Press Release | September 5, 2018
Digital jobs can bring new employment opportunities for young women in developing countries, says a new report by the Solutions for Youth Employment (S4YE) coalition. The report, titled Digital Jobs for Youth: Young Women in the Digital Economy, incorporates insights drawn from 19 case studies and lays out how jobs in the digital economy can increase young women’s productivity, earnings, and financial independence.
Gender disparity persists in the digital economy: globally, the share of women using the internet is 12 percent lower than that of men. Over 1.2 billion women in low and middle-income countries do not use mobile Internet, and women in these countries are 10 percent less likely to own mobile phones than men. Digital jobs can help reduce longstanding occupational segregation, including in the IT sector. Working in the digital economy also offers young women the flexibility to overcome mobility constraints and combat restrictive gender norms. Currently, women only account for only 38 percent of human capital wealth world-wide, compared to 62 percent for men. It is also estimated that $160 trillion in wealth is lost due to gender inequality in earnings. With unemployment rates for youth reported over 300% higher than those for adults, young women are at a higher risk of exclusion, according to the report.
While digital technology continues to create new forms of work, the absence of appropriate policies will prevent it from being fully inclusive. The report examines public and private sector initiatives that aim to close the gender gap in the digital economy. To empower women, governments can ensure women’s online rights are protected, promoting gender-inclusive digital skills in the education system, provide and subsidize equitable access to information and communications technology systems (ICTs), and run public initiatives to close the gender divide in the digital world. The private sector can implement more inclusive policies to address gender bias in the workspace as well as promote gender equity in supply chains.
“Digital jobs offer a unique opportunity for young men and women to overcome social, economic and political constraints to their participation in the workforce,” says Mamadou Biteye, Chair of S4YE’s Board of Directors and Managing Director for Africa at The Rockefeller Foundation. “Policymakers and practitioners can increase women’s labor force participation by supporting digital jobs programs that address the specific needs of young women.”

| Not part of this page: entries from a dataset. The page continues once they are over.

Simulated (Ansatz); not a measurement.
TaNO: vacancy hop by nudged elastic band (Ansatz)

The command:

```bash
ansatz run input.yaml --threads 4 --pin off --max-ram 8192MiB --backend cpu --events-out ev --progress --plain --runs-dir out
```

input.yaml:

The report also provides operational recommendations in designing and implementing gender-inclusive interventions for young women seeking to enter the digital economy. It presents a newly developed typology which identifies the public sector, private sector, online outsourcing, and digital platforms that improve livelihoods, as the four drivers of demand for digital jobs. This typology can be used to map the degree to which digital jobs are accessible to different subgroups of youth and aims to help policy-makers in making investment decisions on local initiatives that support virtual freelancing or digital start-ups, creating more employment and entrepreneurship opportunities for young women.
About S4YE:
Solutions for Youth Employment (S4YE) is a multi-stakeholder coalition, housed in the Social Protection and Jobs Global Practice of the World Bank, that aims to provide leadership and resources for catalytic action to increase the number of young people engaged in productive work. Partners work collectively to develop innovative solutions and pilot new approaches toward youth employment. This report was co-authored by S4YE coalition members including The Rockefeller Foundation, Plan International, RAND Corporation, and the World Bank Group. It incorporates insights drawn from 19 case studies based on past and ongoing employment programs implemented and/or supported by S4YE coalition members that connected youth with digital job opportunities. Case study contributors include Accenture, German Federal Ministry for Economic Cooperation and Development (BMZ), Microsoft, Plan International, The Rockefeller Foundation, United States Agency for International Development (USAID) and the World Bank Group.